Dr Rachel Mathieson invited to be panellist at Emory University's virtual workshop: Vulnerability and the Human Condition Initiative
The online workshop will be hosted by Emory University and takes place across Friday 12 and Saturday 13 March 2021.
“The workshop seeks to look at the status of workers in a corporate system, considering how corporations have changed from grudgingly addressing human vulnerability within a capitalist scheme of wage labour, to increasing rejection of the very idea that human vulnerability should be a matter of corporate concern” states the event page.

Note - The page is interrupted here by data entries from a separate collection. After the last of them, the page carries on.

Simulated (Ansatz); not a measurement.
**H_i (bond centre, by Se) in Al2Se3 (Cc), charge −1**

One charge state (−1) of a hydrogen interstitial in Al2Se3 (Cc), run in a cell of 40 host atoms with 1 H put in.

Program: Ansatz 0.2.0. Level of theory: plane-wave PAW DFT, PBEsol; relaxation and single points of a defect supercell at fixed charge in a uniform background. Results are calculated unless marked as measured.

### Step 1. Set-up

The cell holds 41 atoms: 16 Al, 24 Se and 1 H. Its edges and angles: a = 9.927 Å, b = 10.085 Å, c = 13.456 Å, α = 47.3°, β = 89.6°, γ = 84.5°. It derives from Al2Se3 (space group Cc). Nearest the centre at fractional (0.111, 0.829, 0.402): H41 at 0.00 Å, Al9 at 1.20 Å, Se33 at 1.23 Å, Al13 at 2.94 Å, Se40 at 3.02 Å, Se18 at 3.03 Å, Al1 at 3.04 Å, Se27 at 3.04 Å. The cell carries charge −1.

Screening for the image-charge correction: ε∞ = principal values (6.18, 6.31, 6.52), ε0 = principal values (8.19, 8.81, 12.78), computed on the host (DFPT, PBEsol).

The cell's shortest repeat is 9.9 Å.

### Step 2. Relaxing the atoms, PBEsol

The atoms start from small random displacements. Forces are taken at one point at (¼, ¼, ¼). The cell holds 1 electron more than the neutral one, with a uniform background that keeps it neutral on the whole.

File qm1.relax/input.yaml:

The event abstract positions the concepts of vulnerability theory, the employment relationship, and the State which are the key themes of the workshop: “vulnerability theory identifies the human condition as one of universal and constant vulnerability. That vulnerability is managed and mediated through the creation of social institutions and relationships. As part of the state mechanism for distributing social goods and ensuring society’s welfare, those institutions ultimately can and should be judged by how responsive they are to human vulnerability.”
Dr Mathieson, Research Fellow in the School of Education, will be a panellist alongside eight other scholars from institutions across the United States and Australia. Dr Mathieson’s contribution will focus on the experiences of teachers in schools and colleges in the UK.
“Increasing marketisation of education, and the neoliberal approach to individual responsibility and accountability, are leaving teachers short of organisational support, and teachers are finding themselves targeted or blamed for individual failings or lack of professionalism defined and measured by the institution for which they work. Teaching unions often have to make recourse to protected characteristics such as disability or gender to secure any protection for individual teachers” explains Dr Mathieson.
The session delivered by Dr Mathieson will explore how a vulnerability perspective, which identifies the human condition as one of universal and constant vulnerability, managed and mediated through social institutions and relationships, could help with understanding need to develop resilience through community, rather than individuality.